Review: ‘Midsommar,’ Always Check Reviews Before Traveling

Following the success of last year’s Hereditary (which
I also reviewed, and you can find here in case you missed it) Ari Aster has taken a second stab at the horror genre
with Midsommar – and sticking with his m.o., he also wrote and directed
it. Just like Hereditary, Midsommar spends time examining human
relationships and how grief can affect people, you know – before all hell
breaks loose. Dani (Florence Pugh), is shaken to the core as a horrific tragedy
befalls her sister and parents. She begins to rely even more on her dumbass
boyfriend Christian (Jack Reynor), who unbeknownst to Dani has been questioning
their relationship for quite some time. Dani and Christian have been dating for
3.5 or 4 years, depending on who you ask. They are both graduate students – allowing
us to presume that they are relatively intelligent (spoiler alert: this
presumption gets adequately tested as the film progresses).
One of Christian’s graduate school friends – Pelle (Vilhelm
Blomgren) is from a small community in Sweden. Pelle wants to bring Christian
and their other graduate school friends Josh (William Jackson Harper) and Mark
(Will Poulter) with him for his hometown’s Midsommar celebration. Christian
halfheartedly extends the invitation to Dani, never thinking she would actually
be accompanying the group. Of course she does, and the five graduate students
find themselves in rural Sweden. Almost immediately, the group gets offered
hallucinogenic mushrooms which kicks off a series of events and, at times, causes
the group to struggle with distinguishing reality from fantasy. As the
midsommar festival continues and the group of friends witness more and more of
the local rituals, the sense of dread in the characters, and film, grows exponentially.
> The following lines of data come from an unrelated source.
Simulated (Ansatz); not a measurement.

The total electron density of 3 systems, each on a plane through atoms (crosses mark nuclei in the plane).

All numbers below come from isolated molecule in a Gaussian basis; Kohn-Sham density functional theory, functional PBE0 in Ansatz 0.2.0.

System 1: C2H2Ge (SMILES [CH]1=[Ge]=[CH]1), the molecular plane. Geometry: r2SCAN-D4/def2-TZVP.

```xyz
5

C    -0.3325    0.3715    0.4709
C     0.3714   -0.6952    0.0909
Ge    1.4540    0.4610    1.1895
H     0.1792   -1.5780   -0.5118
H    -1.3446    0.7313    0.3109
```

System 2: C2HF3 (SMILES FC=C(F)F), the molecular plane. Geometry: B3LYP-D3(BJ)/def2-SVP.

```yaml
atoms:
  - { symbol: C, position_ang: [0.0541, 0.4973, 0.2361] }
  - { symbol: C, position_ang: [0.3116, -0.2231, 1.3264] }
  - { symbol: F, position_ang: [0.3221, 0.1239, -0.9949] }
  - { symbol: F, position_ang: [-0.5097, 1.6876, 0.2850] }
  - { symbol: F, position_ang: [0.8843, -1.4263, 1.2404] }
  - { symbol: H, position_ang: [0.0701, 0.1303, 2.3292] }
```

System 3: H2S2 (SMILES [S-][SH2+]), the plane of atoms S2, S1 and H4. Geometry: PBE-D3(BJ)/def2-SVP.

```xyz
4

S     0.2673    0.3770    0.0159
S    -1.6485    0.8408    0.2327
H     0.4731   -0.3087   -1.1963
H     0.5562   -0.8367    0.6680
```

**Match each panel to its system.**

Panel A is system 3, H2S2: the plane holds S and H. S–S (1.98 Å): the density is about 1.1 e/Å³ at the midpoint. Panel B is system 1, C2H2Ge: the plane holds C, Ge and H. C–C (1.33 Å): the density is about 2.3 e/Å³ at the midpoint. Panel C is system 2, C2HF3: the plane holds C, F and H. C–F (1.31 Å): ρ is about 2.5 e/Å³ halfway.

The best parts of Midsommar were the visuals. Unlike
the dark and dreariness we saw throughout Hereditary, Midsommar
is full of color – the flowers, symbols, buildings – all bright and seemingly
welcoming. That is just a surface level facade, as nearly everything has an
underlying sinister element to it.  Aster
certainly has a unique film style that some viewers will be drawn to and others turned
off from. After having seen his past two films, his style is very apparent and
he hasn’t shied away from it yet, and I see no reason that he will in future
works. Most of my favorite moments of the film were scene transitions and
camera angles, a few so powerful that they will certainly be what I remember
most from Midsommar. While Aster does employ numerous artistic shots, many
of which I enjoyed tremendously, there were times it seemed like he is so
focused on trying to capture imaginative moments that he was sacrificing
important aspects of the narrative and plot development. The film’s soundtrack
is also successful, and while it reminded me of Hereditary, it isn’t
able to quite reach the levels of its predecessor.
The film is quite lengthy, clocking in around 2 hours and 20
minutes, but overall there were only small moments that dragged on. Pugh gives a
strong performance and is the standout of the film. Just as Collette was able
to capture a wide range of emotion in Hereditary that really helped
drive the film forward, we see the same from Pugh here. I did get serious Wicker
vibes while watching Midsommar, and normally that is not a good
thing. Midsommar is not the best horror movie I’ve seen in recent years,
and I do not believe it was even better than Hereditary, but Aster is
able to take the audience on an interesting journey – one that is worth
watching and is a fairly successful sophomoric film.